Is your feature request related to a problem? Please describe.

Currently, jj has no command that supports creating a new commit with a specific change ID or changing an existing change ID. This limitation makes it close to impossible to recreate a specific change ID that has been observed in another repository, e.g. through jj-am.sh which can be used to mirror commits across different repositories.
(Setting JJ_RANDOMNESS_SEED after an inverse chacha20 round could theoretically force a specific change ID, but this is not a practical solution.)

Additionally, there are divergent change_id cases, where keeping a commit, but under a new (different) change_id would be desirable. In such cases it would be nice to simply regenerate a new change_id with a single (simple) command for such a commit (possibly keeping a short prefix similar to the divergent change ID at the user's discretion).

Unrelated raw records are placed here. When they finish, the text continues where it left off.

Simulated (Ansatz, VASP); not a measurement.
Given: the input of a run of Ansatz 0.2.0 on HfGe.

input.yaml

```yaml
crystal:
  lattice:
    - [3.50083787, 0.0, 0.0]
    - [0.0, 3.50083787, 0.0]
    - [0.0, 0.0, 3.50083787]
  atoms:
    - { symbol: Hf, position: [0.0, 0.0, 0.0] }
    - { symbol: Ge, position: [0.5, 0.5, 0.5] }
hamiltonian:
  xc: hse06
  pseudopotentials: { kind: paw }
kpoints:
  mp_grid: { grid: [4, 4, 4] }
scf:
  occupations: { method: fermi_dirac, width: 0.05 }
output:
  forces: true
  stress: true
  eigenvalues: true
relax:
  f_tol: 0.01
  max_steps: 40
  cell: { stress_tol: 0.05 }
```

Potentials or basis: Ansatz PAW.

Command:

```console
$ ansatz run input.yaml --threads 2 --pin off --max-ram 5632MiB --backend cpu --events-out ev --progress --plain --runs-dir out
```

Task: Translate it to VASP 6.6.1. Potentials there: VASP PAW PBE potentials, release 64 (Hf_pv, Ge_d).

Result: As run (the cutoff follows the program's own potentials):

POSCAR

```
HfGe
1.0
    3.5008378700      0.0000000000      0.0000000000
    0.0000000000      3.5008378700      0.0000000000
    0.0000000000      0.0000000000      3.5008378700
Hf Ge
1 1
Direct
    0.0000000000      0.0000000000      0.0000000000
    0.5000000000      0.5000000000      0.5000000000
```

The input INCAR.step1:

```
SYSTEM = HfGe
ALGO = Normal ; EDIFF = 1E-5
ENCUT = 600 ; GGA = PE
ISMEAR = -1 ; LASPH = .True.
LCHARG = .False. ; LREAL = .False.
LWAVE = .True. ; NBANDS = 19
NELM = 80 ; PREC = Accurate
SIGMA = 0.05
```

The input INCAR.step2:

Describe the solution you'd like

jj describe --help

  --reset-change-id=<CHANGE_ID>   Assign a specific change ID or prefix to an existing revision.
  --random-change-id              Assign a newly generated random change ID to an existing revision.

Implementation Notes

  • The --reset-change-id option should validate, that the provided change ID follows the expected format ^[k-z]*$
  • Overlong change_ids should be rejected (unless a case could be made for different backends having different change_id lengths, but AFAIK that is not the case).
  • Shortened change_ids (prefix specification) should be accepted, the missing tail should be randomized.
  • A --random-change-id option only needs to be added in case the above suggestion for supporting prefix change_ids is not implemented. With prefix support, jj describe --reset-change-id='' could be used to generate a new, fully randomized change_id.
  • The --reset-change-id option should permit creating divergent change_ids, that way repos with divergent change_ids can be mirrored (by tools like format-patch + jj-am.sh).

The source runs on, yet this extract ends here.